Featurized entities

Caution

This is an advanced feature, which is still under development and hasn’t fully stabilized yet.

In normal operation PBG considers each entity atomic and distinct from all others, and as such it learns an independent embedding for each of them, with no correlation other than the one acquired during training. However, it is common practice to represent some type of data as collections of underlying “features”, each of which has its own learned embedding. The embedding of an entity will be implicitly derived from the embeddings of its features. Sharing a feature will enforce a correlation between the embeddings of two entities.

For example, entities that represent text documents could have their words as features, i.e., an embedding is learned for each word and the embedding of a document is the average of the embeddings of the words it contains.

PBG provides this capability. Featurized mode is activated on a per-entity type basis by enabling the featurized flag on its config. As this feature isn’t finalized yet, the tooling around it isn’t up to par with non-featurized entities, in particular for converting featurized edgelists to the PBG format. Practitioners will have to implement their own converters, based on the format described below. Contributions of converters to and from standard formats are welcome.

The following changes occur in the training process when featurized entities are enabled:

  • The count stored in the entity_count_type_part.txt file refers to the total number of different features that are encountered in the edge files, rather than to the number of different sets of features.

  • Each edge file edges_lhs_rhs.h5 must contain a few more datasets. If any edge in it has a featurized entity on the left-hand side then it must contain two one-dimensional datasets of integers: lhsd_data, which contains the flattened concatenation of the lists of features of all left-hand side entities of the edges in the file, and lhsd_offsets, which contains the “cutpoints” of lhsd_data where the feature list of one entity ends and the one for the next entity starts.

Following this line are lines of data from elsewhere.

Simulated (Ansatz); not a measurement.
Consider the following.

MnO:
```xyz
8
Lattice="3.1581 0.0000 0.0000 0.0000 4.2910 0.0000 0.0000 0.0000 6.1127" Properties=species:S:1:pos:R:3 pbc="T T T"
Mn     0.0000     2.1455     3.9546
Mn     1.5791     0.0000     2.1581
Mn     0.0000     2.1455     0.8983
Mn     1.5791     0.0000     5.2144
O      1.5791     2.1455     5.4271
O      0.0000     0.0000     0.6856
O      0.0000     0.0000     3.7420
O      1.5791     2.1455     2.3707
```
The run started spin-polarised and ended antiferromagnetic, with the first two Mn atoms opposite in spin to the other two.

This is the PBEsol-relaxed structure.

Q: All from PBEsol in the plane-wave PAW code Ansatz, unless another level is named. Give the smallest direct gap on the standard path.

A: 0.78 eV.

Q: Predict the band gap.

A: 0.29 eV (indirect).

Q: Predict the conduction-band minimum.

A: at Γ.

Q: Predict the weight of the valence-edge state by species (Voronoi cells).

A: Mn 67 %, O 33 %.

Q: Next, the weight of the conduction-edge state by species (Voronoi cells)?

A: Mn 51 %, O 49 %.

    Thus the entries of lhsd_data are feature identifiers, while the entries of lhsd_offsets are indices of lhsd_data. Each pair of consecutive entries of lhsd_offsets represents an half-open interval of lhsd_data, thus the first entry of lhsd_offsets should be 0, the last entry should be the size of lhsd_data, and entries should be in non-decreasing order. If the edge file contains \(N\) edges, then lhsd_offsets must contain \(N + 1\) entries.

    • If the left-hand side entity of edge \(i\) is featurized, then its features will be the values of lhsd_data between positions lhsd_offsets\([i]\) (inclusive) and lhsd_offsets\([i+1]\) (exclusive). The \(i\)-th entry of the lhs dataset, on the other hand, can be any value, as it will be ignored.
    • If the left-hand side entity of edge \(i\) is not featurized, then the offset of the entity will be in lhs\([i]\), just as usual. In that case its set of features should be empty, that is, one should have lhsd_offsets\([i]\) equal to lhsd_offsets\([i+1]\).

    If any right-hand side entity is featurized, the same must hold for datasets rhsd_offsets and rhsd_data.

  • Entities are represented as “bags of features”. That is, their embeddings will be the average of the embeddings of their features, similarly to how text documents can be represented as the average of the embeddings of the words they contain.

  • The only form of negative sampling supported for featurized entities is the same-batch mode. Both the all negatives and the uniformly-sampled negatives mode are not supported. Observe that this means that uniform sampling of negatives must be disabled globally.